I understand that you would like to test and run the code you provided.

The code you provided implements the Golden Section Search method for finding the minimum of a unimodal function. However, there are a few syntax errors and missing variable declarations in the code you provided. Here's the corrected code:

Here's how you can use this function:

Define your objective function "func" that takes a vector input and returns a scalar output.
Define your initial point "X0" as a vector.
Define the search direction "d" as a vector.
Define the initial step size "delta".
Call the "GoldenSectionPhaseI" function with the appropriate arguments.

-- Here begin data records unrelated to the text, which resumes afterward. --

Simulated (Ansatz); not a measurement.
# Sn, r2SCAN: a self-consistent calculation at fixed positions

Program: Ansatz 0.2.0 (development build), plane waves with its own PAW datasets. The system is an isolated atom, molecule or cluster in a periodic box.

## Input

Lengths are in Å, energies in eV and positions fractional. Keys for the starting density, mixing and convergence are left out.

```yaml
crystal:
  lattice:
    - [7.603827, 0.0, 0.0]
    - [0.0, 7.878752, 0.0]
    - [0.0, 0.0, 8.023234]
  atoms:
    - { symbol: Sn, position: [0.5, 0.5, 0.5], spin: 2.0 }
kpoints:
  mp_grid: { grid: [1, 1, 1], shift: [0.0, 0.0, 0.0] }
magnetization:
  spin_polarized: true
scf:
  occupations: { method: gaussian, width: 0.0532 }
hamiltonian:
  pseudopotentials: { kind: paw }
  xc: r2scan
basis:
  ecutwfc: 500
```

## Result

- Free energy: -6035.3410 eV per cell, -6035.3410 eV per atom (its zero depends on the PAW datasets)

You can refer to the following example code:

% Define the objective function
func = @(x) 100 * (x(2) - x(1)^2)^2 + (1 - x(1))^2;  % Example objective function: Rosenbrock's function(replace with your own)
% Define the initial point and search direction as 2-dimensional vectors
X0 = [0; 0];   % Initial point
d = [1; 1];    % Search direction
% Define the initial step size
delta = 0.1;
% Call the GoldenSectionPhaseI function
[al, aa, au, fl, fa, fu, nFuncCall] = GoldenSectionPhaseI(func, X0, d, delta);
% Display the results
disp(['al: ', num2str(al)]);
al: 0.52359
disp(['aa: ', num2str(aa)]);
aa: 0.94717
disp(['au: ', num2str(au)]);
au: 1.6325
disp(['fl: ', num2str(fl)]);
fl: 6.4492
disp(['fa: ', num2str(fa)]);
fa: 0.25316
disp(['fu: ', num2str(fu)]);
fu: 107.0291
disp(['nFuncCall: ', num2str(nFuncCall)]);
nFuncCall: 2
function [al, aa, au, fl, fa, fu, nFuncCall] = GoldenSectionPhaseI(func, X0, d, delta)
q = 0;
a1 = 0;
a2 = delta;
nFuncCall = 0;
F1 = func(X0 + a1 * d);
nFuncCall = nFuncCall + 1;
F2 = func(X0 + a2 * d);
nFuncCall = nFuncCall + 1;
while true
    q = q + 1;
    a3 = 0;
    for j = 0:q
        a3 = a3 + (1.618)^j * delta;
    end
    F3 = func(X0 + a3 * d);
    
    if (F1 > F2 && F2 < F3)
        break
    else
        a1 = a2;
        F1 = F2;
        a2 = a3;
        F2 = F3;
    end
end
al = a1;
aa = a2;
au = a3;
fl = F1;
fa = F2;
fu = F3;
end

Feel free to replace the objective function with your own function that you want to minimize using the Golden Section Search method. Make sure to adjust the dimensions of "X0" and "d" based on your specific optimization problem. For example, if your objective function takes a vector of two variables, you would need to set "X0" and "d" as 2-dimensional vectors.

I hope it helps!